Jan 30 2007
Daily Forex Analysis
USD
Yesterday’s US economic calendar was devoid of any meaningful events, and nonetheless the USD devaluated against most counterparts, a devaluation that was mainly prompted by a sharp drop in oil and energy prices. The USD thus gave back some of the gains it had made the previous week and returned to trading above the 1.2950 level against the EUR and 1.96 level against the GBP. This, however, signals no more than a repositioning for dollar traders, ahead of this week’s tons of data USD traders await tomorrow’s GDP and Fed interest rate decision, as well as important inflationary data in the figure of the PCE (Personal Consumption Expenditure) and the Employment Cost Index. Today is thinner on US releases and the only one scheduled is the Conference Board’s Consumer Confidence, which is expected to hit a 5 year high. Lower Energy costs, tiding stock markets, and a strong labor markets are among the reasons that could drive such a rise in Consumer Confidence, which, in turn, is positive for the USD because optimistic consumers tend to spend more at the stores, consumption that eventually leads to economic growth. Although we expect the figure to come as strong as, and maybe even stronger than consensus estimates, the market’s reaction might prove to be somewhat restrained due to the far more important data due out in the upcoming days. A downside surprise, however, might aggravate USD declines, though probably not too strongly.
EUR
On a calendar also empty of meaningful events, the EUR found support in hawkish rhetoric by ECB officials that has been later confirmed in a speech made by the European Central Bank governor Trichet. Trichet commented on the accelerating money supply growth and the still-existing upside risks for inflation. By doing so, the governor signals the markets on a Q1 interest rate rise in the Euro Zone, a rise that can take place even as soon as February. Today’s most significant data release from Europe will be the German Consumer price Index that is expected to bounce back above the ECB comfort zone. On an annual basis, the CPI is expected to come at 2.2%.

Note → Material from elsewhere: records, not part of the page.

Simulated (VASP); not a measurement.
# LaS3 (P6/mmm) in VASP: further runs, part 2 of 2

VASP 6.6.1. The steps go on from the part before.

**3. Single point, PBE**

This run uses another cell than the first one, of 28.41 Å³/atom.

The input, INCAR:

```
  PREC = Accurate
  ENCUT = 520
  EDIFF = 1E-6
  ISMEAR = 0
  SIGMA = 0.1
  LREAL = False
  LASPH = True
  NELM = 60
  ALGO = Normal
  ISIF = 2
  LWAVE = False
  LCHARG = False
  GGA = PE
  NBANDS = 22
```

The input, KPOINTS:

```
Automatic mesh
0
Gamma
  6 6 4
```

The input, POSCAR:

In the UK, the GBP was weaker against the majors after one of the BoE members said that the soft labor market can push wage growth lower and cool inflation pressures. Even the firm CBI trade survey yesterday wasn’t good enough for the GBP as both the ECB and Federal Reserve are likely to be hawkish in their upcoming statements. However, the strong survey suggests that the retail sector is still holding up to the economy and raising rates is still part of the shrug equation.
JPY
Yesterday, the JPY was trading around a 4 year low against the USD as consumer spending in Japan came out weak, raising more doubts about whether the Bank of Japan will lift interest rates next month. Domestic spending has long been one of Japan’s biggest problems because even though corporate profitability has increased, there has been minimal wage growth; keeping prices unchangedMeanwhile, Japanese household spending fell a surprisingly big 1.9% in December, casting some doubt on whether consumption recovered in the fourth quarter as much as economists had originally expected. JPY weakness is therefore likely to continue today as well, with the currency’s only hope being the Manufacturing Purchasing Managers Index scheduled later today.